More credit cards going to buyers with imperfect credit

Sally Herships Aug 11, 2016
More people with poor credit are getting credit cards, according to a new report. Visual Hunt
HTML EMBED:
COPY

According to a new report from the Federal Reserve Bank of New York, more consumers with poor credit are getting credit cards, but at the same time, the delinquency rate is dropping

While it might sound like a conundrum wrapped in a riddle, “the short answer is this isn’t so odd,” said Ezra Becker, senior vice president of research and consulting for financial services at TransUnion, one of the nation’s largest credit bureaus.

Notes Becker, there are a few things that can affect delinquency rates. 

“One of them is internal to consumers and where they are with their finances, and the other is external to consumers,” he said, “where the economy is, and how many of them have jobs, and who’s getting credit, and where are lenders issuing credit.”

With a strong economy and relatively low unemployment, Becker said, we may want to reassess the group of borrowers we’re calling iffy.

“There’s lousy and then there’s lousy. Subprime these days are not the same as subprime back in 2009,” he said.  

Today’s subprime consumer, a borrower with a credit score lower than around the 600 range, is not the same borrower he or she was during the financial crisis.  

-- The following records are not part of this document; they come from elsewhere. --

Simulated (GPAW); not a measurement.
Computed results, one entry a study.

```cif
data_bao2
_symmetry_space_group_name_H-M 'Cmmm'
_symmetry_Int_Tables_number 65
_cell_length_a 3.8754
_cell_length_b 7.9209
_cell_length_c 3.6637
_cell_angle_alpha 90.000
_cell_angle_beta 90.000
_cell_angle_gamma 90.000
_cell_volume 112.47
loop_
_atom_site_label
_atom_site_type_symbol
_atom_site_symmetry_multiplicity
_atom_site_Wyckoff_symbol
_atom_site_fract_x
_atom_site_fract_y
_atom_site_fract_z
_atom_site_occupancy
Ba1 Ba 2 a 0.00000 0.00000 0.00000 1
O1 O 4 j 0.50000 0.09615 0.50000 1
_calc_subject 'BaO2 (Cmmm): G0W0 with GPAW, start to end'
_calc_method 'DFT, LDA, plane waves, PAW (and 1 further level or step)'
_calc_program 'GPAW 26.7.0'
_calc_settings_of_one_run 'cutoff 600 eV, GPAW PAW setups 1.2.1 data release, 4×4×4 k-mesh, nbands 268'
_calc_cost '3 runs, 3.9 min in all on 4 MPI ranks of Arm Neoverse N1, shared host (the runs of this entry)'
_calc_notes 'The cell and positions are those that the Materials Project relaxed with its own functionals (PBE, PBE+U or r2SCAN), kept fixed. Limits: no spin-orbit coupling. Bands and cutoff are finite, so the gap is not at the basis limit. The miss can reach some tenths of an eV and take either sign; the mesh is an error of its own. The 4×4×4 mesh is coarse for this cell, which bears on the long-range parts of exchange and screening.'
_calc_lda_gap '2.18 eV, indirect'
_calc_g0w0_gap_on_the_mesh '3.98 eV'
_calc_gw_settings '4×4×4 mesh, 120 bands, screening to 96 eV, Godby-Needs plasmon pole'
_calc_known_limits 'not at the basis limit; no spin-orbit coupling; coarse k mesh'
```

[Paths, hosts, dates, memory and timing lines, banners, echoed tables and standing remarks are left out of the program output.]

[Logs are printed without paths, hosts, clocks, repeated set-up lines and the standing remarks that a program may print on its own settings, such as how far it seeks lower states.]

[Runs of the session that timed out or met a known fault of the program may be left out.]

“Something like 70 to 80 percent of people with a low credit score — they’re going to be fine,” said Chi Chi Wu, a staff attorney with the National Consumer Law Center. “They do repay their debts. Once they’ve recovered and gotten back on their feet.”

“Credit scores don’t measure your ability to repay — that depends on your income and expenses, notes Wu. “What they measure is your past pattern of repaying.” 

A big relief because our national credit card bill is $729 billion.